For Austrians, Santa is an import that has become well-known through Hollywood movies, American T.V. shows, and Christmas songs in English. We understand his job and his importance to American kids, but traditionally we do not believe in him or ask him for presents; he is obviously not real, so what would be the point. Instead, we have Christkind, who is so different from Santa.
First, Christkind is female and is an angel while Santa is male and rather human looking. Since Christkind is an angel, she has wings and thus flies from household to household and does not use reindeers or a flying sleigh as Santa does. Because Christkind means Christ child, she is also rather slim and definitely not “fluffy” like Santa. She is dressed usually in a white or silver or gold dress and wears a crown or halo. She does bring gifts but does not come through the chimney, and she also helps decorate the Christmas tree (see yesterday’s post). Even though it is important for Austrian children to be nice to receive the gifts they wished for, Christkind does not bring coal; that is associated with St. Nikolaus and December 6. The history of Christkind is supposedly connected with Martin Luther, the church reformer; he wanted to shift the focus from the saint celebrated on December 6 with gifts to the birth of Christ; since most had a hard time associating Christ with gifts, the gift-giver morphed into a child-like angel. Children do send a letter with their wishes to the Christkind, but in Austria, the Christkind has its own address; letters are sent to the town Christkindl, which is a real town. In Bavaria, children send their letters to Himmelstadt, “Heaven Town.”

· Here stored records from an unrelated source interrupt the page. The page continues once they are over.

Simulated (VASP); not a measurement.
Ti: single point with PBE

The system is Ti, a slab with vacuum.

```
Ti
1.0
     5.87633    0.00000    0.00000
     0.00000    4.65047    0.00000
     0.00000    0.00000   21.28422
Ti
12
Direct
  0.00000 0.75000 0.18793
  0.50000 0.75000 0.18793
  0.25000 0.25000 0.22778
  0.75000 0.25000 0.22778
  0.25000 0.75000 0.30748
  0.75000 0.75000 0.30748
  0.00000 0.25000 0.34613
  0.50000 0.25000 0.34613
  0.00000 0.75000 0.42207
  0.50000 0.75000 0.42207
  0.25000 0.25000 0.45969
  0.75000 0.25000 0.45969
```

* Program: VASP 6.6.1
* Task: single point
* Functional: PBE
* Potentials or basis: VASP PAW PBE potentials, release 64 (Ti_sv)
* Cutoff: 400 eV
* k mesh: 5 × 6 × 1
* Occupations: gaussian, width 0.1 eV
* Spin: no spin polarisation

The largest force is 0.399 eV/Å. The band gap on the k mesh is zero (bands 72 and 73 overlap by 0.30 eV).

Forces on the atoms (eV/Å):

However, Santa Claus is becoming more and more well-known through the media and advertisements, and this upsets quite a few. So there is actually a kind of fight going on between Christkind and Santa it seems, and the Christkind has plenty of supporters on the web. There is for example, a site named “Santa-Claus-Free Zone.” I grew up with Christkind, but since I am now living in the U.S., our household has adopted both figures: Christkind brings the big gifts under the tree in the evening of December 24 and also decorates the tree, and Santa stuffs the stockings in the early morning of December 25. No fighting for dominance here.